Jimmy Giuffre: again about the noble art of jazz trio





There is a record which the beloved ECM recently reissued in a luxury, 180 grams double vinyl format, a recording which is someway a musical mistery (read here below).

Jimmy Giuffre on clarinet, Paul Bley on piano and Steve Swallow on double-bass created a masterpiece: recorded in 1961 under Creed Taylor producing and Dick Olmstead's masterful recording and engineering, it was previously issued on Verve as a two separate records titled "Fusion" and "Thesis".

The master-tapes had possibly a few hands swappings in the decades, maybe returned the property of Jimmy Giuffre's Estate or something... anyway the recordings were reissued several years ago for ECM as a two-records set...

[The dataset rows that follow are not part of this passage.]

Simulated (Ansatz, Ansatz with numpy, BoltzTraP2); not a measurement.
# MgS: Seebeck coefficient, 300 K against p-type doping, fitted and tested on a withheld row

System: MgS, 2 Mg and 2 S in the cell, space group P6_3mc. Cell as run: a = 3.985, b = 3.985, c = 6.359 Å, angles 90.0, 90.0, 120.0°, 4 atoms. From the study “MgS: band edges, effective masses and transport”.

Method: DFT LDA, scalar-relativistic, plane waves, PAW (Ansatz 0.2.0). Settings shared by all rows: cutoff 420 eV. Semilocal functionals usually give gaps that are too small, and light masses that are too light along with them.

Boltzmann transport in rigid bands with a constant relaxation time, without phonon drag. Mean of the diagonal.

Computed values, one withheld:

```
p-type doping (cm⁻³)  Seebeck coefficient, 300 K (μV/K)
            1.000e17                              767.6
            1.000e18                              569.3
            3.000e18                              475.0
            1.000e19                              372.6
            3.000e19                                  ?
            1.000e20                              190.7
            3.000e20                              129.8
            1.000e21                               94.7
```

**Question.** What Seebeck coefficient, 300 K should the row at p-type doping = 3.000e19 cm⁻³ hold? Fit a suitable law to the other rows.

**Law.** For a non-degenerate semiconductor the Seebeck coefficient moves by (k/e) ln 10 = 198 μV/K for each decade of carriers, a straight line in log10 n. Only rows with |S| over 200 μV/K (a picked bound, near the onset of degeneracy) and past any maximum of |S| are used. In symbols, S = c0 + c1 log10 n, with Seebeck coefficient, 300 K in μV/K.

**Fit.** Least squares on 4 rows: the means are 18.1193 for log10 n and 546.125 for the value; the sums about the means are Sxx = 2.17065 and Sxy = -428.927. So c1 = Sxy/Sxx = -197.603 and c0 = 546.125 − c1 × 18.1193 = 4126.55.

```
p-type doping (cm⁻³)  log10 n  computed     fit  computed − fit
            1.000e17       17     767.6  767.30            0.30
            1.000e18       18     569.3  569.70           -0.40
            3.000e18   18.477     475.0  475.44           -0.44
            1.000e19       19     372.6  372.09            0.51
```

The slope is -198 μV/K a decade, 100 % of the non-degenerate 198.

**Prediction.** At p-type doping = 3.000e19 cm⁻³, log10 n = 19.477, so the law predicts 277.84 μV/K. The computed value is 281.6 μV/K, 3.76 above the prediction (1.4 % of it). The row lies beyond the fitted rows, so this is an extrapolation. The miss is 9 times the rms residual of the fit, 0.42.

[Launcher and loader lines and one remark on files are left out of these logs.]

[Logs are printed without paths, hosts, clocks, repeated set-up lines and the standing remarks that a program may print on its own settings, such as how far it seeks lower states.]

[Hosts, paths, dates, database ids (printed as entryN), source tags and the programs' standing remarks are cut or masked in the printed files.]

The trio is a true supergroup, all the members are leaders; the music is angular, cool, icy in shapes and meanings, flowing under the diamond needle like lava.

Mr. Olmstead, the recordist, recorded the musicians in few hours in two sessions spanning few days in an high ceiling, large studio using the best mike ever: a stereo AKG C-24 microphone.

From the beautiful cover B/W shots you see a pipe-smoking Bley and two algid, neat looking Swallow and Giuffre on wood studio-risers and the C-24 on a mike-boom: that's it... enough for creating a timeless masterpiece... not without these stellar musicians, of course.

The music is so pure, perfect... the recording, you'd bet it, is the Best of the VERY Best!

The clarinet is right side, the double bass super centered, deeeeep and rich of over-tones and the piano... at left... the sounds come from well beyond the speakers outer boundaries, with an absolutely stunning, huge soundstage, both deep and wide.

Dynamics are simply perfect... limitless from ppp to FFF, solo and tutti...

A truly perfect record: a desert island one, the best spent EUR 30 - the cost of the 180 gr./2lps ECM reissue - of the year, period.

Do you a favour... buy this double vinyl record-set, while stock lasts.